ULabel, however, will get you quite far and scale to ~1M labels.

Anticipating that we’ll have many different labels when working with more data, we’d like to express that all 3 labels are species labels:

is_species = ln.ULabel(name="is_species").save()
is_species.children.set(speciess)
is_species.view_parents(with_children=True)
Hide code cell output
_images/97cd303ca9519922601c4f328d5e6f0031b93b8015d24a06f085e9f5c5bcd9d2.svg
studies = [ln.ULabel(name=name) for name in ["study0", "study1", "study2"]]
ln.save(studies)
is_study = ln.ULabel(name="is_study").save()
is_study.children.set(studies)
is_study.view_parents(with_children=True)
Hide code cell output
_images/4a487ad92a55651e99c4e4ce4009af948202fcc641351940af2629255b674e8a.svg

Register features

For every set of studied labels (measured values), we typically also want an identifier for the corresponding measurement dimension: the feature.

When we integrate datasets, feature names will label columns that store data.

Let’s create and save two Feature records to identify measurements of the iris species label and the study:

ln.Feature(name="iris_species_name", dtype="cat").save()

# create a lookup object so that we can access features with auto-complete
features = ln.Feature.lookup()

Run an ML model

Let’s now run a mock ML model that transforms the images into 4 high-level features.

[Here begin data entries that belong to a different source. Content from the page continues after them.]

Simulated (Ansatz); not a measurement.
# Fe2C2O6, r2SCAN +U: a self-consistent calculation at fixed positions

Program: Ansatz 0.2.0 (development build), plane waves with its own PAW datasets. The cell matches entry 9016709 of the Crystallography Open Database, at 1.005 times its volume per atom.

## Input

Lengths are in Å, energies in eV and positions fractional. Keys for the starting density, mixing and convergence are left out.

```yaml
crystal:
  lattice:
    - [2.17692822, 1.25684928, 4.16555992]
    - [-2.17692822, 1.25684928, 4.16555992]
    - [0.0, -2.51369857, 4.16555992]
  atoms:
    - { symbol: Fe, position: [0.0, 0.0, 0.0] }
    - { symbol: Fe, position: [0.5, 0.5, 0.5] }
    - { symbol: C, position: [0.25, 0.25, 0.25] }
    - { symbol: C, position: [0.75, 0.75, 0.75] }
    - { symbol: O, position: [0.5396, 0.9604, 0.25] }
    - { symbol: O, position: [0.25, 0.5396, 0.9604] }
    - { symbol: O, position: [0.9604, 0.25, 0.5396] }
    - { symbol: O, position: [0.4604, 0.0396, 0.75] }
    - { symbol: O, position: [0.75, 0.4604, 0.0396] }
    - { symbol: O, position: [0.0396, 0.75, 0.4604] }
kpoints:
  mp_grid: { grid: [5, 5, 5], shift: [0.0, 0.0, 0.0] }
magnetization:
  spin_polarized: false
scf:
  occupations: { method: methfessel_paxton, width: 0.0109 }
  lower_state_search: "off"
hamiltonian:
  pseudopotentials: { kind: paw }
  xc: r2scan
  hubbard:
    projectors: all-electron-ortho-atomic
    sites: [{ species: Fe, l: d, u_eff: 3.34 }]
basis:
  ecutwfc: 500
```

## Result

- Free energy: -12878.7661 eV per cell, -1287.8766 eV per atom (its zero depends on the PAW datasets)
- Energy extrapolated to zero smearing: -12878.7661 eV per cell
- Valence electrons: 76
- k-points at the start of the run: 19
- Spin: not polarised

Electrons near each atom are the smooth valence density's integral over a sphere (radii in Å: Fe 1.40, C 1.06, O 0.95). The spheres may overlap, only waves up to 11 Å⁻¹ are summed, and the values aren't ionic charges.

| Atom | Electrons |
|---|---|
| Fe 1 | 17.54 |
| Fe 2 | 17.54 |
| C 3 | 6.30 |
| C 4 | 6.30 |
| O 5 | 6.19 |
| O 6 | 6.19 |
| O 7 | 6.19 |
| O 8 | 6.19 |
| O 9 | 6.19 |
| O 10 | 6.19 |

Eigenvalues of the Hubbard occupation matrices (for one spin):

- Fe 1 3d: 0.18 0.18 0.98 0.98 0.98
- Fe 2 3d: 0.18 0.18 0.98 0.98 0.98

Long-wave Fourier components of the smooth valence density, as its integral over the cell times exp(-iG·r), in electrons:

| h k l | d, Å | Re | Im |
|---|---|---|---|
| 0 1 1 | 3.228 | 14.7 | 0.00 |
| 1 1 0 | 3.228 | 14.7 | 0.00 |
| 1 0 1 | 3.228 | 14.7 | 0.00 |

def run_ml_model() -> pd.DataFrame:
    transform = ln.Transform(name="Petal & sepal regressor", type="pipeline")
    ln.track(transform=transform)
    input_data = ln.Collection.filter(name__startswith="Iris collection", version="1").one()
    input_paths = [
        path.download_to(path.name) for path in input_data.artifacts[0].path.glob("*")
    ]
    # apply ML model
    output_data = ln.core.datasets.df_iris_in_meter_study1()
    return output_data


df = run_ml_model()
Hide code cell output
💡 saved: Transform(uid='gzL8KJt6OelI', name='Petal & sepal regressor', type='pipeline', updated_at=2024-05-19 23:23:29 UTC, created_by_id=1)
💡 saved: Run(uid='0LiZ43vXlo5liMUV0RSD', transform_id=2, created_by_id=1)
💡 tracked pip freeze > /home/runner/.cache/lamindb/run_env_pip_0LiZ43vXlo5liMUV0RSD.txt

The output is a dataframe:

df.head()
Hide code cell output
sepal_length sepal_width petal_length petal_width iris_organism_name
0 0.051 0.035 0.014 0.002 setosa
1 0.049 0.030 0.014 0.002 setosa
2 0.047 0.032 0.013 0.002 setosa
3 0.046 0.031 0.015 0.002 setosa
4 0.050 0.036 0.014 0.002 setosa

And this is the pipeline that produced the dataframe:

ln.core.run_context.transform.view_parents()
Hide code cell output
_images/23161e65f55e8fa7411ebe3b6e88fe5826575b46af2f3c83fc8136e7a52ae286.svg

Register the output data

Let’s first register the features of the transformed data:

new_features = ln.Feature.from_df(df)
ln.save(new_features)
How to track units of features?

Use the unit field of Feature. In the above example, you’d do:

for feature in features:
    if feature.type == "number":
        feature.unit = "m"  # SI unit for meters
        feature.save()

We can now validate & register the dataframe in one line:

artifact = ln.Artifact.from_df(
    df,
    description="Iris study 1 - after measuring sepal & petal metrics",
)
artifact.save()
Hide code cell output
💡 path content will be copied to default storage upon `save()` with key `None` ('.lamindb/SlGWQhSRAsBBpNFCi64d.parquet')
✅ storing artifact 'SlGWQhSRAsBBpNFCi64d' at '/home/runner/work/lamindb/lamindb/docs/lamin-tutorial/.lamindb/SlGWQhSRAsBBpNFCi64d.parquet'
Artifact(updated_at=2024-05-19 23:23:32 UTC, uid='SlGWQhSRAsBBpNFCi64d', suffix='.parquet', accessor='DataFrame', description='Iris study 1 - after measuring sepal & petal metrics', size=5347, hash='zMBDnOFHeA8CwpaI_7KF9g', hash_type='md5', visibility=1, key_is_virtual=True, created_by_id=1, storage_id=1, transform_id=2, run_id=2)
artifact.features.add_feature_set(ln.FeatureSet(new_features), slot="columns")

Feature sets

Get an overview of linked features:

artifact.features
Hide code cell output
Features:
  columns: FeatureSet(uid='89vRDkS1DsNXvKWh80Hv', n=5, registry='Feature')
    sepal_length (float)
    sepal_width (float)
    petal_length (float)
    petal_width (float)
    iris_organism_name (cat)

You’ll see that they’re always grouped in sets that correspond to records of FeatureSet.

Why does LaminDB model feature sets, not just features?
  1. Performance: Imagine you measure the same panel of 20k transcripts in 1M samples. By modeling the panel as a feature set, you’ll only need to store 1M instead of 1M x 20k = 20B links.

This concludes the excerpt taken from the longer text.